Mike Hommey schrieb am Saturday, den 20. February 2010:

> On Sat, Feb 20, 2010 at 09:03:10AM +0100, Marc Haber wrote:
> > On Fri, 19 Feb 2010 18:51:11 +0100, Raphael Hertzog
> > <hertzog@debian.org> wrote:
> > >On Fri, 19 Feb 2010, Marc Haber wrote:
> > >> On Fri, Feb 19, 2010 at 12:08:16PM +0100, Raphael Hertzog wrote:
> > >> >   * More than 1000 source packages[4] are already using the new source
> > >> >     formats "3.0 (quilt)" and "3.0 (native)". Have you updated your own
> > >> >     packages already?
> > >> 
> > >> Why should I?
> > >
> > >http://wiki.debian.org/Projects/DebSrc3.0#WhyshouldIconvertmypackageto3.0.28quilt.29format.3F
> > 
> > I don't see any valid reason to convert packages which already use a
> > patch system such as dpatch to the new thing. Debian is in dire need
> > of manpower taking care of our core infrastructure, converting
> > dpatch-based packages to quilt is a total waste of manpower.
> 
> If your dpatches are simply patches and not scripts, converting to 3.0
> (quilt) is a few minutes job: rename the files, rename 00list to series,
> adapt its content, remove your patch system from debian/rules, change
> the build-deps accordingly, write a debian/source/format file containing
> 3.0 (quilt). Done.
I think dpatch is much easier to use and simpler to debug than quilt (yes I
use both systems). 

So I still don't see a reason to convert. 
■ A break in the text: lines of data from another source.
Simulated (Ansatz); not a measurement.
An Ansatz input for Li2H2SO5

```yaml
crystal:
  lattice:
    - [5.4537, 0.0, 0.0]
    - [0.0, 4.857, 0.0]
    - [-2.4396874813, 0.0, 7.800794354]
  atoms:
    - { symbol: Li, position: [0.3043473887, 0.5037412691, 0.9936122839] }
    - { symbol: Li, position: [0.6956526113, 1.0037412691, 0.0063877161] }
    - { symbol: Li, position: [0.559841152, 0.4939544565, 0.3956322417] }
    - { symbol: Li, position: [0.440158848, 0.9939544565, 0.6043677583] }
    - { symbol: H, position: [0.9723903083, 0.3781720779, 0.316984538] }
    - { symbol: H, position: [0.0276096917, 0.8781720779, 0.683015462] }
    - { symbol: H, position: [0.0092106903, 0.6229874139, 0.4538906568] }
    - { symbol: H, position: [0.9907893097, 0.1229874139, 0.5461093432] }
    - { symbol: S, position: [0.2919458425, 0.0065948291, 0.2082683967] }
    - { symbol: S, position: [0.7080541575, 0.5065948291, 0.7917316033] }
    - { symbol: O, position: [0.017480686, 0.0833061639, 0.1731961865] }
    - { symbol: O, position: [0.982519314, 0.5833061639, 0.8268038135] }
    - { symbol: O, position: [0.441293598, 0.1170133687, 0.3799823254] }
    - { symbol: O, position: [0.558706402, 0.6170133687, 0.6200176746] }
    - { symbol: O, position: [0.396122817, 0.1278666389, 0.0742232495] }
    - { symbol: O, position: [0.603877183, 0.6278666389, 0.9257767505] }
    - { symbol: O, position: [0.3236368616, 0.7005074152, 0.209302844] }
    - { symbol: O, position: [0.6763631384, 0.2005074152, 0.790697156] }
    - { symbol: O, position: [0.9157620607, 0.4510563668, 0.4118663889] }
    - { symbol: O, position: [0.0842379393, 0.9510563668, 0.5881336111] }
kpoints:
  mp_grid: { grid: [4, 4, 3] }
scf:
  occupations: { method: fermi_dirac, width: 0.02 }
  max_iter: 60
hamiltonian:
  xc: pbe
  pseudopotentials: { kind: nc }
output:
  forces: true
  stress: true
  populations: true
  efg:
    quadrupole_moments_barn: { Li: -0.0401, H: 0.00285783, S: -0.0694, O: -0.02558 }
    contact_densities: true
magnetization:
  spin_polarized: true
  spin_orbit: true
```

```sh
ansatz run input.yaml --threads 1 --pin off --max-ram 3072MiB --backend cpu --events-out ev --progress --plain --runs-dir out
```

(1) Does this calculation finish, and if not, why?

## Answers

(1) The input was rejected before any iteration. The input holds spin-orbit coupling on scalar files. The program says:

For many packages (one upstream, already working patch system) converting to
quilt just means more work. 

source 3.0 (quilt) is still missing tools to make it working out of the box.
If you quilt not only in debian packages its fucking annoying that you need
to change to patch of your patches from patches/ to debian/patches depending
on what you are working on. 

IMHO 3.0 would have been much more successfull if it wouldn't have called
quilt and dpkg would have all tools needed to work with the system (push,
pop, create patch and so on). 

The way it is now, I don't see a reason to invest the extra work.